Kranzberg Lecture by James Williams

Humans, Technology, and Nature: A Recipe for Crises?

Wednesday, 15th July 2020, 6:00 p.m. to 7:30 p.m. Time zone: Central European Summer Time (CEST) Converter to you own time zone


James Williams received a doctorate in Public History and the history of technology from U.C. Santa Barbara in 1984.  He taught at two community colleges in California from 1971 to 2008 and at Stetson University (Florida) from 2014-2015. He was executive director of the California History Center & Foundation from 1978 to 2002 and worked during these years as a public historian in cultural resources management, historic preservation, and litigation support.

A long-time member of ICOHTEC, he served on the board in the 1990s, as vice president from 2001-2008, as president from 2008-2011, and as editor of ICON from 2011-2015.  He was co-founder and co-chair of Envirotech from 2000-2004, served as Treasurer of the Society for the History of Technology from 1992-2000, on the Board of Directors of the National Council on Public History from 1988-1991, and as president and later executive secretary of the California Council for the Promotion of History from 1982 to 1994.
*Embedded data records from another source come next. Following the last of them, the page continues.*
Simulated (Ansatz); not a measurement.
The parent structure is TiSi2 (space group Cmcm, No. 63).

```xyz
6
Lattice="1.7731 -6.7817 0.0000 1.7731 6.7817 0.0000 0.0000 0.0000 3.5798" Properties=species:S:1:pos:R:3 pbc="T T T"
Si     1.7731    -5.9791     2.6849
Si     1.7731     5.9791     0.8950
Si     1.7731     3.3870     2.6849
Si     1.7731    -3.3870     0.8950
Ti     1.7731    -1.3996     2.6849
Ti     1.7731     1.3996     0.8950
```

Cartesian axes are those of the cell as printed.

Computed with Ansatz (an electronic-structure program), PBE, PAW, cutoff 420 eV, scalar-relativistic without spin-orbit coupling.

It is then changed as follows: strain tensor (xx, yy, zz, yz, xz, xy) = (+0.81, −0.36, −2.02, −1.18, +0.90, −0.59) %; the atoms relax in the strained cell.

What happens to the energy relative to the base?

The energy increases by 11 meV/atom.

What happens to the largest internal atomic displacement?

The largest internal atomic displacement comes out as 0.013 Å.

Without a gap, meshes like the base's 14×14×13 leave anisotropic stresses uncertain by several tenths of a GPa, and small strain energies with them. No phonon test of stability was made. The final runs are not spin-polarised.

Dr. Williams’s primary field of interest is the historical relationship between people, technology, and the environment.  He published Energy and the Making of Modern California (1997) as well as numerous articles.  His “Understanding the Place of Humans in Nature” in Illusory Boundary: Environment and Technology in History (2010) has been widely cited and is particularly relevant to the theme of this year’s ICOHTEC symposium.


Abstract

To understand the human/nature relationship, one must look at how people, technology, and nature interact. Because humans come from many cultures and experiences, we have not always understood our relationship to nature in the same way. Nevertheless, we are all part of nature, and our physical beings are comprised of many of the same elements and rhythms that make up the world around us.  Since the Enlightenment, however, Euro-American rationalism cleaved humans from nature even as they remained a part of it.  This Cartesian duality led people to harness their technologies toward exploiting the Earth for our own needs and desires, nature’s agency acting as the only constraint against us. Our voracious appetite for control over nature begat an entirely new epoch, the Anthropocene, and consideration of it in the history of technology requires us to examine how the relationship of humans, technology, and nature has been and will continue to be a recipe for crises for humanity and nature.